Sunday, September 5, 2010

Top 10 Energy Efficient States

Best States for Energy Efficiency

Sept. 3, 2010
By: Elisa Wood

If you live in Connecticut, California, Maryland, Massachusetts, Pennsylvania, New York, Texas, North Carolina, New Jersey or Ohio your state is doing something right – a lot right – when it comes to energy efficiency.

The ten states deserve kudos, in that order, for policies that encourage energy efficiency, according to a report issued this week by the Center for American Progress and Energy Resource Management Corp.

If other states achieve similar market dynamics, the US construction industry may pull out of its current slump, says the report, “Efficiency Works: Creating Good Jobs and New Markets through Energy Efficiency.”

The US could add 625,000 full-time sustained jobs over the next decade if it retrofits 40 percent of the nation’s homes and commercial buildings, according to the report. Such an effort would bring $500 billion in new investments to upgrade 50 million homes and office buildings and generate as much as $64 billion a year in cost savings for U.S. electric ratepayers.

Why is this especially important now? Because the economic downturn cost more than one in three construction workers their jobs, leaving unemployment in the industry “at Depression-era levels,” the report said.

“To confront this crisis, the U.S. jobs market needs sustained new demand for the skills of construction workers that is grounded in providing real value to the economy through enhanced productivity, greater efficiency, and improved asset value for real estate,” said the report. “Such a solution is readily available. Our country needs a national program to retrofit America’s homes, offices, and factories for energy efficiency—a program that can provide an important answer to the jobs crisis facing our country.”

As is often the case with US energy policy, it is states, not the federal government, leading the way in fostering energy efficiency markets. The report identifies ten strategies employed by top states. They are:


•Energy efficiency measures in Renewable Portfolio Standards—policies that not only require utility companies to meet a set portion of demand from renewable energy but also include energy efficiency as a qualifying form of clean energy.
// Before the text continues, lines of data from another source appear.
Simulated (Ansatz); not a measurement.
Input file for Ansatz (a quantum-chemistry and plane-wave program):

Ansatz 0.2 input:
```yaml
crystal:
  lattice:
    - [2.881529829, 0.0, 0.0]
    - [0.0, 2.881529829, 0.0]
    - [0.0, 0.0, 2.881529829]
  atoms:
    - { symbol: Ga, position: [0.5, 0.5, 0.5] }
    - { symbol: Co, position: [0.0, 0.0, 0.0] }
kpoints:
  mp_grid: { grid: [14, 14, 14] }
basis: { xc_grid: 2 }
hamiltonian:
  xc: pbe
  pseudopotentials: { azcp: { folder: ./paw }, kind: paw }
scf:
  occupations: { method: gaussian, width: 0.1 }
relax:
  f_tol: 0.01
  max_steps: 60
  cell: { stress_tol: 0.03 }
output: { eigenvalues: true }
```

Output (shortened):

•Energy efficiency measures in Renewable Energy Credits—policies that establish markets for tradable clean energy credits and include energy efficiency as a qualifying clean energy resource.


•Energy efficiency specific standards that require utilities to plan for meeting a percentage of future growth in demand through energy efficiency instead of increasing supply. These policy tools include Energy Efficiency Resource Standards and Energy Efficiency Portfolio Standards.


•Unbundled utility structures in which energy transmission and distribution utilities are separate from power generation companies that own power plants, encouraging least costs strategies for meeting energy demand through conservation.


•Decoupled utility rate structures, where utilities’ rates are adjusted to compensate for changes in the volume of energy sold, removing the structural disincentive to conserve energy.


•Aligning efficiency with utility companies’ shareholder benefits, such as bonus rates of return, reimbursing program costs, or other incentives that help transform efficiency from a special program into a core business practice.


•Penalties for noncompliance with energy efficiency standards, to ensure that well-intentioned programs are effectively implemented, monitored, and improved upon over time. Effective policies must have real consequences.


•Regulatory cost-benefit tests that focus on utilities’ real costs, in order to isolate the specific value offered by energy efficiency investments.


•Property-assessed financing structures that link the benefits of installed efficiency to a building, rather than the owner of the building, allowing repayment of financed investments to transfer automatically to new owners.


•Service assessment delivery structures, which allow government jurisdictions to directly facilitate financing of upfront capital costs, assuring repayment through municipal or other service assessment mechanisms.


The top states do not use all of these measures, but they have “developed important pieces of the puzzle,” the report said. Still others are moving in the right direction, among them Virginia, Hawaii, Michigan, Maine, Nevada, Delaware, New Mexico, Florida, Illinois and Utah.